Nee J, Smith GM, Sheares A, Rustagi I. Linguistic justice as a framework for designing, developing, and managing natural language processing tools. Big Data & Society. January 2022. doi:10.1177/20539517221090930
The increasing ubiquity of natural language processing (NLP) tools that learn from and use human language is undeniable. NLP-powered tools now produce records of court hearings, inform job interview analyses, respond to our verbal requests through smartphones, and more. However, NLP tools don’t serve all people equally: they often perform better for certain speakers and advance linguistic profiling. So, a critical question remains: how can these technologies equitably serve all members of society, regardless of their language background?
The concept of linguistic justice can be used to frame NLP tool development in a way that
centres the needs of all users, rather than prioritising speakers of privileged languages like “Standard” English. Linguistic justice is achieved when all individuals are granted equitable access to social, political, and economic life, regardless of their linguistic repertoire. Linguistic justice, then, requires that NLP tools serve diverse speakers and signers equitably.

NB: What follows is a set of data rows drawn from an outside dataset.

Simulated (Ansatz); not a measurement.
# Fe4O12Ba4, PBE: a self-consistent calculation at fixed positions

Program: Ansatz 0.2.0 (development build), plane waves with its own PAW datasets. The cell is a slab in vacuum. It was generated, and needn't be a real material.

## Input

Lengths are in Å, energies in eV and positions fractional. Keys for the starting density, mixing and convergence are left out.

Our commentary examines in detail two issues with current NLP tool development. First, if NLP tools learn from datasets that lack sufficient data from speakers of minoritised language varieties, those tools may underperform for those users. Secondly, NLP systems can use language to infer information about the identities of users - a process known as linguistic profiling. Even when protected information (e.g., race, gender) is not directly provided to an NLP system, the system may still infer a users’ identity from features of their language use. Inferred characteristics may then be used to mediate access to goods, services, and opportunities, resulting in unlawful discrimination.
We present nine specific actions that researchers, developers, and business leaders can take to design, develop, and manage NLP systems that advance linguistic justice. This includes, for example, working with diverse language communities in participatory and empowering ways, ensuring language data is labeled by people familiar with the particular language variety, and examining and altering power structures so that the needs and perspectives of those at the margins are prioritised.
Instead of being comfortable with the status quo, this work requires imagining and working towards a world where users of all language varieties are able to equitably access social, economic, and political life. It requires rethinking how we collect data and what data we value in NLP development. Our nine actions provide a path forward toward that world – whereby NLP systems can advance linguistic justice and thereby, social justice.